Only a few weeks ago, it was all golden for David Fincher’s study of greed in our modern,  technological world, The Social Network. It had taken the majority of the Oscar predicting awards for Best Picture (including the Golden Globe), and it seemed to be completely unbeatable in the upcoming finale to the awards season, the Oscars.

But then, The King’s Speech, the constant second place finisher to Social Network's champion, started winning everything. It began with the Producer’s Guild Award, which raised an eyebrow; but, I was willing to pass that off as older Hollywood showing preference for a more traditional film as opposed to the decidedly different Social Network. I assumed that result would flip again when voting was opened up to younger members of the Hollywood establishment.

Then, King’s Speech won the Director’s Guild Award for Best Picture and the Screen Actor’s Guild Award for Best Cast (SAG’s equivalent of Best Picture) and suddenly, King’s Speech went from the film likely to give “Mr. Darcy” an Academy Award and became the clear favorite to win big on Hollywood’s biggest night.

So, why the switch? What happened to derail Social Network's award-winning train in favor of King’s Speech little engine that could? As I mentioned in my previous post on this subject, winning an Academy Award has a lot to do with marketing, backroom meetings, who-knows-who, P.R., and various other things that have nothing whatsoever to do with the actual films. So what I feel happened to grant Colin Firth an Oscar for Best Actor for King’s Speech, Tom Hopper an Oscar for Best Director for King’s Speech, and the film itself an Oscar for Best Picture, is that the film’s mysterious, never-seen and rarely mentioned but vitally important P.R. people got that older part of Hollywood to show their remaining strength by giving all their support and pushing for everyone else to give the same to a more traditional type of Best Picture winner at the expense of the more unusual choice, Social Network.

As for the other major categories:

Writing: Neither Christopher Nolan nor The Social Network will go home empty handed, as Inception wins Best Original Screenplay and Aaron Sorkin takes Best Adapted Screenplay for Social Network.

Lead Actress: Annette Bening is again going to lose to a younger actress, as Natalie Portman takes the award for her dark turn in Black Swan.
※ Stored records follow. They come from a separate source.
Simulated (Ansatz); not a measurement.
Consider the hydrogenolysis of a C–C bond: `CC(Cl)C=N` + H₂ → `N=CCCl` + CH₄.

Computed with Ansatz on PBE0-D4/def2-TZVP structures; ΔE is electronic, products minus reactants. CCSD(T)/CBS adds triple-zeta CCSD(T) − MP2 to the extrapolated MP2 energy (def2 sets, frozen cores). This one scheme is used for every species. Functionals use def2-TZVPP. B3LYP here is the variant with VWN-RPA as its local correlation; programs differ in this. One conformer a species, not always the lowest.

Supporting Actor/ Actress: The Mark Wahlberg produced, real-life Rocky, The Fighter tops both of these categories as Christian Bale gets recognition for being one of the most talented actors in Hollywood today, and Melissa Leo gets recognition for a career that’s almost as old as some of her co-stars.

Keep in mind, these are just my opinions and theories. I don’t know anything for certain, including who will actually win Sunday night, and I am far from a Hollywood insider, so please don’t take my words as gospel.